Dr. Sivan Goren-Arzony studies premodern and early modern poetry from South Asia. She received a Ph.D. in Comparative Religion from the Hebrew University (2019) and was a fellow at the Harvard Society of Fellows (2018–2022). Her research uses literature composed in Sanskrit, South-Asia’s cosmopolitan language, and Malayalam, the language of Kerala (a region in South India) to study the foundation and consolidation of South Asian vernacular literary cultures. The main questions that motivate her research are how groups of individuals develop local literature after centuries of confining the composition of expressive texts to the cosmopolitan language, what forms this literature takes, and what inspires it. She mainly works on poetry composed in Rubies and Coral (Maṇipravāḷam), a literary style combining Sanskrit with Malayalam. Her research at Mandel-Scholion focuses on the place of women in this literature, whose early compositions were mostly dedicated to the praise and description of wealthy, local courtesans. Her areas of interest further include the study of women in premodern South Asia, literary theory, South Asian poetics, Kerala’s social history, and translation theory.
Selected Publications:
“I Talk to the Wind: Maḻamaṅgalakkavi’s Maṇipravāḷam Naiṣadhacaṃpū." In Sensitive Readings: The Pleasures of South Asian Literature in Translation, edited by Yigal Bronner and Charles Hallisey, University of California Press, 52–57, 2022.

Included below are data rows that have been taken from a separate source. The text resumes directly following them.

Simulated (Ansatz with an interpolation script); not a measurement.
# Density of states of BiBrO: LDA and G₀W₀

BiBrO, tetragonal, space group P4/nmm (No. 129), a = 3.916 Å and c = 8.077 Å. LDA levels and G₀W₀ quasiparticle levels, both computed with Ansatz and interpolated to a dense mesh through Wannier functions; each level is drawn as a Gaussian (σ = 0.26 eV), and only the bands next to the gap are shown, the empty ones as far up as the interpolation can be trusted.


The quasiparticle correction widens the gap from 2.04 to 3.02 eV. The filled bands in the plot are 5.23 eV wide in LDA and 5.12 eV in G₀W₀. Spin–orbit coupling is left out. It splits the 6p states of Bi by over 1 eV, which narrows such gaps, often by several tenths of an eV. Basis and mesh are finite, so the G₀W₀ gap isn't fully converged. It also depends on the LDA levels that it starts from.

“On Sanskrit Lotuses and Bhāṣā Lilies: Poetic Flaws in the Līlātilakam.” In Linguistic and Textual Aspects of Multilingualism in South India and Sri Lanka, ed. by Erin Mc’cann and Giovanni Cioti, Pondicherry: École française d'Extrême-Orient, 429–452, 2021.
“Sweet, Sweet Language: Prakrit and Maṇipravāḷam in Premodern Kerala.” In The Indian Economic and Social History Review 58 (1): 7–27. DOI: 10. 1177/0019464620980905, 2021.
“An Actor in Red and White: The Cākyār Community and the Early Maṇiprāvaḷam Corpus.” In Two Masterpieces of Kudiyattam: Anguliyankam and Mantrankam, edited by David Shulman and Heike Oberlin, 306–25. Delhi: Oxford University Press, 2019.